Since 2004, complying with the new tax rules for deferred compensation under Internal Revenue Code ("Code") § 409A has been a source of ongoing discussion. You likely have received several executive alerts regarding the subject. The final documentary compliance deadline (December 31, 2008) fast approaches, and it appears that there will be no more postponements. As a result, any agreement or plan that provides for deferred compensation (i.e., almost any form of compensation paid in a calendar year later than the year in which it is earned) should be put into writing and comply with Code § 409A by December 31, 2008. Code § 409A and its penalties do not apply to only traditional executive compensation, such as deferred compensation plans and equity compensation/stock option plans; they also apply to employment agreements, severance agreements/plans, change in control agreements/plans, consulting agreements, and non-compete agreements that provide for deferred compensation.

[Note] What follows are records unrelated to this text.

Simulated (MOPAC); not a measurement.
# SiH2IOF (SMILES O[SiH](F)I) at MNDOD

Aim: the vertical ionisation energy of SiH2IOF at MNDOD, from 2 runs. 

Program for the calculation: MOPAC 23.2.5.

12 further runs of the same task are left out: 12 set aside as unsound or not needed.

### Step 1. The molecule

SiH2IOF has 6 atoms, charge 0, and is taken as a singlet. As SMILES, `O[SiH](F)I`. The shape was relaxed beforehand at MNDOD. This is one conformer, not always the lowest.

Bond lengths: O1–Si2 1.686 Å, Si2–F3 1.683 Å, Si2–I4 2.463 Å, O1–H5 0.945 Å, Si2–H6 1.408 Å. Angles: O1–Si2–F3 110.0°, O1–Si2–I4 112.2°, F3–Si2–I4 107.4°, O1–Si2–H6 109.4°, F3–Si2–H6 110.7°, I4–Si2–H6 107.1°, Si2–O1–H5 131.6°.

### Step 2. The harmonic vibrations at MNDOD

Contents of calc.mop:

The consequences for Code § 409A compliance failures are significant, and fall upon the executive rather than the employer. Failure to comply with Code § 409A will result in accelerated income taxation with related penalties, including a penalty tax (of at least 20% of the amount of deferred compensation), plus penalties and interest on the underpayment.
Most deferred compensation arrangements may be brought into compliance with Code § 409A without materially changing the economic terms. However, it is important to identify Code § 409A compliance issues so that applicable corporate governance requirements may be satisfied and any necessary contractual consents may be obtained.